John Mulligan
Union membership bill an issue at labor secretary hearing
01:00 AM EST on Saturday, January 10, 2009
WASHINGTON — California Rep. Hilda L. Solis won bipartisan Senate support Friday for her nomination to be Labor Secretary in the Obama administration. But the battle lines were clearly — if politely — drawn for a potential clash on legislation that is a top priority of unions.
“Your life is one that epitomizes the American dream,” said Sen. Michael B. Enzi of Wyoming, the ranking Republican on the Health, Education, Labor and Pensions Committee, which held a hearing on whether to recommend full Senate confirmation — seemingly a foregone conclusion soon after President-elect Barack Obama takes office. Solis, 51, is the daughter of immigrants, the first in her family to attend college (on a Pell grant), and a veteran public official who has served eight years in the House
But Solis resisted repeated Republican efforts to pin her down on whether she and Obama will seek early action on the “Employee Free Choice Act,” a bill that would make it easier for unions to organize workers into collective bargaining units. It would have workers indicate a desire to join a union by filling out a card, rather than voting by secret ballot — hence the bill’s nickname, “card check.” Business is staunchly opposed to the measure.

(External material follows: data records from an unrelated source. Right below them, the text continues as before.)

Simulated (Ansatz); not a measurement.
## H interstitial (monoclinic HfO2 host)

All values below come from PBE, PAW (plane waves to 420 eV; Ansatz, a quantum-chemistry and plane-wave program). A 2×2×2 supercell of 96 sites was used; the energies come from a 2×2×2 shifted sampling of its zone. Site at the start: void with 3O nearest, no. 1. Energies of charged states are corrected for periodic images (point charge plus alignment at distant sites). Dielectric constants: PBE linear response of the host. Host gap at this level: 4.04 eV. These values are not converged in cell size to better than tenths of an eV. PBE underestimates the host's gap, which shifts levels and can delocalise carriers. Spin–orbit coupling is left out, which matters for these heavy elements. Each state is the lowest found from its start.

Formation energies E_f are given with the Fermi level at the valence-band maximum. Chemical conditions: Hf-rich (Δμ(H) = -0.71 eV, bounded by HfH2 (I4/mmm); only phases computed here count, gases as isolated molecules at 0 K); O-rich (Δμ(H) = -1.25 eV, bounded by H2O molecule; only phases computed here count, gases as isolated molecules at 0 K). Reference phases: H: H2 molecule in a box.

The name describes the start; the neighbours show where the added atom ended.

Solis reaffirmed Obama’s support for the bill but said she couldn’t talk about the administration’s plans for it because she has not discussed it with Obama. She similarly deflected questions about other controversial labor issues.
Without committing themselves to any legislative timetables, Democratic senators, including Edward M. Kennedy of Massachusetts, the panel’s chairman, and Jack Reed of Rhode Island made the case that unions are an important instrument for improving American wages and working conditions.
Obama faces a dilemma on the legislation. He supported it as a senator and he owes a debt to organized labor, which worked hard and spent heavily to elect him. But Obama also campaigned on a promise to end the bitter partisan divide in Washington in order to make the government work better. Few actions would irritate Republicans and their business constituency more than an early campaign to push the unionizing measure into the law books.
“It would set the tone for the whole Congress,” Enzi said, “and I don’t think it will be a good tone.”
Republican Sen. Lamar Alexander described his efforts as a onetime governor to encourage the non-union Japanese automaker Nissan to build a factory in his state of Tennessee — and the unionized General Motors to locate a plant nearby. Solis declined Alexander’s request to say whether she would protect current law that permits workers to refuse to join unions in Tennessee and 21 other “right-to-work” states.
Reed said the wages of Tennessee’s non-union Nissan workers “wouldn’t be as high if there wasn’t a union” in the nearby GM plant.